On the face of it, installing a replacement burglar alarm in a cellar wouldn’t seem to have much to do with learning management technology, would it? But the twenty or so hours I’ve spent over the course of a few recent evenings and weekends, which ironically were supposed to take my mind off work, have prompted more than a few new thoughts about learning, what I do in my day job and how I feel about it. Before we go on, I should say that struggling to wire up various bits and bobs on my own and away from natural light is not my idea of a social learning experience but it has been very interesting nonetheless.
To start off with, I should say that I like a bit of DIY, I know a little about electrics but I know nothing about electronics. Our old burglar alarm had stopped working, we had removed the door between kitchen and hall which had previously completed a normally closed circuit (I am going to hit you with something hopefully insightful about the nature of learning management below when I talk more about different kinds of circuit so no channel switching please) and both the alarm’s manufacturer and distributer had seemingly gone bust. Even Google failed to come up with any working contact details or even a sniff of documentation.

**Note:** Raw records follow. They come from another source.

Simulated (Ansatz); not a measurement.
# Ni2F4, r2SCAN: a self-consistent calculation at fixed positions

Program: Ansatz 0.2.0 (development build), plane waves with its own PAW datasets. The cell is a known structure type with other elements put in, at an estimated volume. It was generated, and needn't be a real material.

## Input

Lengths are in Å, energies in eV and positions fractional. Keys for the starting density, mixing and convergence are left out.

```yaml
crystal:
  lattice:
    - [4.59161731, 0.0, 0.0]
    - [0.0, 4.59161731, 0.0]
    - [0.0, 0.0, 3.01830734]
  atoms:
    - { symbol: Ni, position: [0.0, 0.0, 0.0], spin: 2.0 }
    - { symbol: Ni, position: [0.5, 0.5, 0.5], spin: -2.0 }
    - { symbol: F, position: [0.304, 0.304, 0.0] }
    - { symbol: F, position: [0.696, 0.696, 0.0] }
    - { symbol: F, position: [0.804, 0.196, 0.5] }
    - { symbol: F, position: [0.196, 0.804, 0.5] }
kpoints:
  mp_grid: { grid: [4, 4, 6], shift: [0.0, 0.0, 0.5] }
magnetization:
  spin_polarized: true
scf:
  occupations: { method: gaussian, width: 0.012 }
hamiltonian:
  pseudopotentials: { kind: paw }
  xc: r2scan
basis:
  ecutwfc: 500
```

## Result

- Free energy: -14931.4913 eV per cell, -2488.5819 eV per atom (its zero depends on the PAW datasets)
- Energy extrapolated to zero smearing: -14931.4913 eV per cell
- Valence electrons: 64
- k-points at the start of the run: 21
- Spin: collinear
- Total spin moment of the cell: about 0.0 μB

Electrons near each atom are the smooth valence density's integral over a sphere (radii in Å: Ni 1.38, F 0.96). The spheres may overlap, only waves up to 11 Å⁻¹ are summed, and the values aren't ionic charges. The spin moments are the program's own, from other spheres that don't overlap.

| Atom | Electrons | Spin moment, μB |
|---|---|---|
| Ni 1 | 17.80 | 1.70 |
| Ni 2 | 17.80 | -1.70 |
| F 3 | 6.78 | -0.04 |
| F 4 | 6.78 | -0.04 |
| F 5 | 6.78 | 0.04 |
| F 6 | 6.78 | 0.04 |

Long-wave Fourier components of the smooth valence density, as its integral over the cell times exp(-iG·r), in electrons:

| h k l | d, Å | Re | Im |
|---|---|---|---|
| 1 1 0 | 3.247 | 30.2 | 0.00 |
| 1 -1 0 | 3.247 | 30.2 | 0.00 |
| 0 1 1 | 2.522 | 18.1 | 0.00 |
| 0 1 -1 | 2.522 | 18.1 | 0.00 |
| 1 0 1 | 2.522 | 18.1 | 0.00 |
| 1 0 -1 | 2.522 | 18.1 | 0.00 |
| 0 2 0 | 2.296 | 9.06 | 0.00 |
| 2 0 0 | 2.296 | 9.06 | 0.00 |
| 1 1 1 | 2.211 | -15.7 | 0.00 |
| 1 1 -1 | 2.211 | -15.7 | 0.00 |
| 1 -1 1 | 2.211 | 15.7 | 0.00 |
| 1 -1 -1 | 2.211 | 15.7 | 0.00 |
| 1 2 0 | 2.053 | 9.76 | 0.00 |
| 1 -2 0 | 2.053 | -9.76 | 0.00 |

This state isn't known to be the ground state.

In other words I was looking down both barrels of having to Get Someone In, who would inevitably recommend Putting A Complete New System In – much like dealing with a new technology provider. But I knew a lot of the existing components could be re-used, I didn’t want to have to take floorboards up or go up ladders and I most certainly did not want to redecorate. Metaphorically, I get enough of that at work. I know, I thought, I’ll just replace the control panel myself and put a few more sensors in: cheap, greener than it might have been otherwise, a potentially learningful experience and a bit of fun into the bargain. Champion!
The first thing I learned is that it’s actually quite hard to evaluate which products are really going to satisfy your requirements without taking the plunge and making a purchase. The marketing materials don’t tell the whole story, of course, there are relatively few genuinely useful user stories out there on the internet and it’s almost impossible to get an installation manual unless you’re registered as being a “proper” installer. Because I was expecting this to be way out of my comfort zone I ended up buying not necessarily the “best” system but one for which I could get an installation manual and which I was confident could be expanded if and when my skills and experience grew.
The installation manual occupied more than a 100 pages of densely packed PDF and took no prisoners. Written by obviously brilliant engineers, it made no concessions to how the rest of us think. However, such is my stubbornness / vanity / quest for self-development (delete as appropriate), this was nowhere near enough to put me off. I will admit though that when I discovered that the control panel came with spare resistors I did begin to wonder if I’d bitten off more than I could chew.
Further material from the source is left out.